Lou Whiteman: Most of it is the old Dow Agrosciences businesses. As people may recall, the Dow-DuPont came together with the plan to shuffle the assets around and create three more-focused companies. This is the combined, with scale, agriculture business of those two chemical giants. The operations are pretty much split between seeds and crop protection, which they do a lot of these modified seeds, specialized seeds. Then the other side of it is not Roundup, they don't own that, but a range of fertilizers and more importantly, herbicides and other products. We can get into it in depth, but there's a lot of synergies here, because increasingly, we are moving toward crops that resist certain herbicides, which makes it easier to get rid of weeds. It's a business that has a lot of potential, there's all sorts of stories about it. If you're a soybean farmer and you plant these herbicide-resistant soybeans, and then you spray the herbicide, your next-door neighbor darn well better have that too or they're going to lose their crop. There's almost a perverse way that once a product gets popular, it stays popular and grows. We're in the early days, but that's what Corteva is going for with soybeans and a lot of other products.

Sciple: These two sides of the business rhyme together. They will develop some type of, whether it's pesticide or an herbicide, or what have you. Then they'll also develop a proprietary seed that is resistant to those pesticides or herbicides. One thing you're going to talk about the business, historically Monsanto has been so dominant in the industry that Corteva is actually paying significant amounts of royalties to Monsanto for using some of their trades. But there are some opportunities for Corteva, and you talked about the investment case here, as they move more and more of their products to their own proprietary seed trades and things like that. They can take out some of those licensing fees they're paying to Monsanto, it really gives them an opportunity. You can project out over the next several years where they can expand their margins in a meaningful way.

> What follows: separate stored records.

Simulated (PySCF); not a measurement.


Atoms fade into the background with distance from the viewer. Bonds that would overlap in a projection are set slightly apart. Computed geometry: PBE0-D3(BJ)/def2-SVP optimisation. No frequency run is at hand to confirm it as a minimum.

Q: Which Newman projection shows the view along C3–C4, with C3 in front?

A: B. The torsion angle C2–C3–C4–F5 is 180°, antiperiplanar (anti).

Whiteman: The idea of it, if you have a better mousetrap, it will sell. Your customers are very reliant on getting the best yield they have. That has been the business model for these chemical companies, that's why they are so involved in ag. We have a company at scale, they're one of a few, but are really trying to do this in a coordinated way at scale where they can really dominate a market.

Sciple: Just to throw some numbers out there. In 2018, about 18% of their portfolio was patented to their own existing in-house patents. They expect to have 34% of that by 2023, so really expanding the patent portion of their portfolio. Also introducing some new herbicide, pesticide products to the market. Hopefully, it can take some share from Monsanto, some of these other companies. I pulled a stat, two-thirds of Corteva's pioneer soybean seed use Monsanto's chemical traits now. A significant portion of their seeds that are subject to some of these licensing fees. But overtime, it can bring those down and hopefully expand margins as well as when they're launching some of these new products. The other thing to think about as well is, since the spin, they've been trying to get some of their costs under control, reducing headcount, those sorts of things. Can you tell us some about their efforts there, Lou?

Whiteman: They've reduced their manufacturing footprint pretty substantially, I think from 29 to 20 facilities since 2017. Headcount is down 25%. Again, this is what you'd expect from a merger. There's a lot of efficiency to be rung out here. Frankly, they've done a decent job of it. I don't think they would say, we're going to get into in a second about the activists, but they're the first to say that the job isn't over. But this is an early days company that they're still trying to put together the pieces they have and develop it out.

Sciple: We talked about that margin expansion opportunity. If you look at their adjusted EBITDA margin, about half of their competitors, Bayer, Monsanto, have given about 26.9% FMC, and other competitors about 28% compared to about 14% for Corteva. We talked about this opportunity to expand margins as they introduce new products and get less reliant on some other licensed trades. However, for some investors, not happening fast enough, in particular, Starboard Value. (SVAC)

Whiteman: Starboard is a very well-known activist fund. We started getting hints back in November that they were going to get involved, and they have now nominated eight directors to the board for the 12 places and they are seeking to oust CEO Jim Collins due to what they call mediocre performance. We should note that, since this company went off on its own, June 2019, the stock is up 32%. That's basically in line with the S&P 500 and it's a lot better than either the other two, its sibling companies that came out of Dow-DuPont. DuPont is up about maybe 19% and Dow less than that, about 10%. It's not that the company has underperformed, but there is, as you say, the margins aren't what they want. Collins, the CEO, in response to Starboard said, "Probably the only question in the whole discussion is our view of the timing of the improvement." They were first to say, there's an improvement. It's going to be interesting, as far as an investor, looking at the stock to see who's in-charge in the next few months and whether or not there is an overhaul in the strategy which could be good, could be not so good.

Sciple: It'll be interesting because the management has laid out, like we talked about earlier, a path to where you can see margin expanding over time, and given the nature of the business, once you get in with these farmers, this is your core business. You have to grow these crops. Once you're in with these folks, it's going to be very difficult to dislodge them. There's clearly an opportunity there, it's going to be interesting to see with activists coming in, whether that is something that accelerates the pace of this transition or whether this is a distraction that gets in place of their execution. We'll see. I will say that Starboard historically has been a great allocator of capital. When they identify an opportunity, there tends to be real value there.